The matter first came before the High Court on 1st March 2004 when Ms Justice Finlay Geoghegan joined the first defendant’s spouse to the proceedings and, in doing so, held that where there were two co-owners of a property the subject of an application for an order for sale in lieu of partition, the other owner should, unless unavailable, be joined so as to ensure that the constitutional principles of fair procedures are observed and that the individual circumstances of all the interested parties could be taken into account by the court.
The substantive matter then came before Ms Justice Laffoy on 31st January 2006 . The issue identified by counsel for the second defendant in the proceedings was that in cases involving registered land a judgment creditor did not have sufficient locus standi to seek an order for partition or, by extension, an order for sale in lieu of partition in order to satisfy the judgment debt and that the court had no jurisdiction to make such an order in cases of co-owned registered land.
The distinction between registered and unregistered land arose from the manner in which a judgment mortgage operates in each title system. In the case of unregistered land the judgment mortgage operates in the same way as a mortgage created by deed; the relevant legal estate which has been mortgaged vests in the mortgagee (in this case the judgment creditor) which provides that creditor with sufficient interest in the land to seek partition. However, in the case of registered land under the Registration of Title Act, 1964 the registration of a judgment mortgage did not give the creditor any interest in the land and the judgment creditor’s rights were limited to those contained in section 71 (4) of that Act.

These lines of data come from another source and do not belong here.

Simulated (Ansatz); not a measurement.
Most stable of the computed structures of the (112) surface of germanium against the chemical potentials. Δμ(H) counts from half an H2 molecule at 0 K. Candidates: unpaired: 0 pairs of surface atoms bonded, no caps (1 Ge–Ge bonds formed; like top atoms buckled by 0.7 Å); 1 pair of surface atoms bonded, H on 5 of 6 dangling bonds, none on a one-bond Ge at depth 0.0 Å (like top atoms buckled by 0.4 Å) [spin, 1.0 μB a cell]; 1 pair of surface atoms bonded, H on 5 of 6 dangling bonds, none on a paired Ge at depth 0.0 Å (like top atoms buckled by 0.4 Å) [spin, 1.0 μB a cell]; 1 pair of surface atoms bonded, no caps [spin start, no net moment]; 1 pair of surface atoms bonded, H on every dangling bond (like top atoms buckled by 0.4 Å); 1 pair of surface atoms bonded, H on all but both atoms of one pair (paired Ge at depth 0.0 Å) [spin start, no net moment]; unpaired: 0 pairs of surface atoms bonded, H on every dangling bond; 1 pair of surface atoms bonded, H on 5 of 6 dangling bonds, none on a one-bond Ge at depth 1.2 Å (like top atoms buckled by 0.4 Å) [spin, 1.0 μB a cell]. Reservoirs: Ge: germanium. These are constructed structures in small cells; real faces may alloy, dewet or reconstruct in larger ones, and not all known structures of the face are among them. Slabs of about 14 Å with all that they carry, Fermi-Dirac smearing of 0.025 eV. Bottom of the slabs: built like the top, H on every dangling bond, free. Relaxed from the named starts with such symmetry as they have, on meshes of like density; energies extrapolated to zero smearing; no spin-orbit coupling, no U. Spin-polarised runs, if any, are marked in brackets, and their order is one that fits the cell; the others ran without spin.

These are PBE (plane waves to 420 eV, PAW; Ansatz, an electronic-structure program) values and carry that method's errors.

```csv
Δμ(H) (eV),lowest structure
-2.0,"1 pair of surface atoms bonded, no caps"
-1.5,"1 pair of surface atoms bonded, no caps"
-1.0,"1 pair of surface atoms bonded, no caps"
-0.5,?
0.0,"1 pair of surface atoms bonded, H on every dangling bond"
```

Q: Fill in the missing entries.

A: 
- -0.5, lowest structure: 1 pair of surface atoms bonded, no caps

The court held that it did not have any jurisdiction to order a sale in lieu of partition other than by the statutory jurisdiction conferred on it by the Partition Act, 1868 and that a judgment mortgagee in cases of registered land did not have sufficient interest in the land to seek the benefit of that Act. The court held that it did not have any inherent jurisdiction to grant a sale in lieu of partition and that the Registration of Title Act, 1964 itself did not provide any such specific remedy to a judgment creditor.
The underlying debt the subject of the proceedings was settled following the outcome in the High Court. However, the legal point was a matter of some considerable importance to the plaintiff and had implications for a large number of similar cases. Therefore, the plaintiff wished to appeal the decision to Supreme Court . The first point that fell to be considered by the Supreme Court was whether such an appeal could proceed where the underlying matters in contention had been resolved. It was submitted on behalf of the plaintiff that the point of law in this instance was not one limited to past events particular to this matter and was a matter of such public importance as to warrant determination in this case. The Supreme Court allowed the appeal to proceed on the basis that the legal representatives for the second defendant would act as legitimate contradictor in the matter.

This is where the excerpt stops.